As part of the American 4th July Celebrations, Disney Plus has released a film of Hamilton, made in 2016, which features the original Broadway Cast, which it is streaming in Australia from 3rd to 7th July, and which, thanks to the American Embassy in Canberra, I was invited to view.
Deliberately ambiguous, with a cast of non-white actors portraying America’s founding fathers and other historical figures, brilliantly designed costumes that suggest historical accuracy without actually being so, and scenery on revolving stages constantly materialising on the brilliantly lit stage, Hamilton tells the story of founding father, Alexander Hamilton, by detailing major events in his life through a fusion hip-hop, soul, R & B, and conventional show tunes.
The concept and execution of the show is breathtaking. Its sheer pace and complexity is both exhausting and exhilarating. Your eyes are continually tantalised by swirling figures, magnificent costumes and striking lighting effects, while your ears strain to capture every syllable of the brilliant dialogue, delivered at break-neck speed, by the ever-changing milieu of characters, appearing, and then disappearing as seamlessly as they arrived.
While you don’t have to be student of American history to follow the plot, it would certainly be an advantage. Otherwise it’s unlikely that many non-Americans will fully appreciate the historical nuances which abound, or recognise many of the historical characters being portrayed. The colour-blind casting offers little assistance in this regard, and no doubt, watching it in a theatre, the significance of many of the plot details are likely to escape.
Despite this, the brilliant staging, the intensity of the performances and the choreographic spectacle, are more than sufficient to stamp Hamilton as a “must see” musical experience.
All these elements were revealed at very first viewing, and among the advantages of viewing a film of the production, is the opportunity to experience subtleties of the actor’s performances in close-up. Another is the opportunity to watch it a second time……with surtitles.
Being familiar with most of the lyrics from my CD of the show, I thought I had heard everything significant, first time through. But the surtitles were a revelation. Miranda’s extraordinary facility to manipulate words, and rhymes, to match, exactly, the complex personalities of each of his characters, is captivating, and part of the appeal of the show.
But, as anyone who’s been to an opera quickly realises, there is so much more to be discovered with the assistance of surtitles. In the case of Miranda’s marvellously complex lyrics, it’s tantamount to rediscovering the brilliance of the show for the first time.
Another advantage of this excellent film is that it captures for posterity the performances of the original Broadway cast. These performances will become the templates for the actors who succeed them in the many productions this show will inevitably spawn around the world.

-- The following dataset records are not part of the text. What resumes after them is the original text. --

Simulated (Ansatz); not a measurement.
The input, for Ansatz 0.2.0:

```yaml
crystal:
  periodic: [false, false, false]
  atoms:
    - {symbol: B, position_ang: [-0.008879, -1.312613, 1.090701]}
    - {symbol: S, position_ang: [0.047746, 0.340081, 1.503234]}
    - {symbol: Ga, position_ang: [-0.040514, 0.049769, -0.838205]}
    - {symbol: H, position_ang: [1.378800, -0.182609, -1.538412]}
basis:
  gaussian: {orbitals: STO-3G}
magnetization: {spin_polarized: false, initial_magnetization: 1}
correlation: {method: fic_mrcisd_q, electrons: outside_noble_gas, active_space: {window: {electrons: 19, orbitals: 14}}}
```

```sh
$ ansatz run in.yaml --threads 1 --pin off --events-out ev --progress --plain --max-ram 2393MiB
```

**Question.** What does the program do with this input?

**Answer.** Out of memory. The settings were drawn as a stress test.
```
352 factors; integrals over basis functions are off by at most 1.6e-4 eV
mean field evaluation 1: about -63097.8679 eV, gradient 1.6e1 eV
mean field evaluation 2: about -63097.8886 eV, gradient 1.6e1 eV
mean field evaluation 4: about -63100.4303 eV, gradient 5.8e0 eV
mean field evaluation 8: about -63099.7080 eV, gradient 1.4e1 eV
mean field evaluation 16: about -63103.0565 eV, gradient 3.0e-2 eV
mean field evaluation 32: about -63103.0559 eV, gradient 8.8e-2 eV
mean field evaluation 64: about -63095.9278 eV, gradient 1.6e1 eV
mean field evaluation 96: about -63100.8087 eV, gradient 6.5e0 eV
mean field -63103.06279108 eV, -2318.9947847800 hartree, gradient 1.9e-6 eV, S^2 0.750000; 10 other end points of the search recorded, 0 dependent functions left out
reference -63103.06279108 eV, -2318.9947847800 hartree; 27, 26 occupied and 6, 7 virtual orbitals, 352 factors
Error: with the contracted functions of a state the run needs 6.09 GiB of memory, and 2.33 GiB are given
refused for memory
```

Included among these performances is that of the creator of Hamilton, Lin-Manuel Miranda, who, besides being one of the producers, and providing the book, music and lyrics, also plays the title role of Alexander Hamilton in this production. His is an impressive performance, but it will be interesting to see other actors interpret this role.
There are many other strong performances, including that of Leslie Odom Jr., who plays Aaron Burr, Hamilton’s rival, and ultimately, his assassin. Daveed Diggs as Thomas Jefferson, and Renee Elise Goldsberry as Angelica Schyler, Hamilton’s sister-in-law, both give commanding performances, while Phillipa Soo brings a captivating mixture of fragility and strength to the role of Hamilton’s long-suffering wife, Eliza. Christopher Jackson also impresses with the dignity and warmth of his characterisation of George Washington.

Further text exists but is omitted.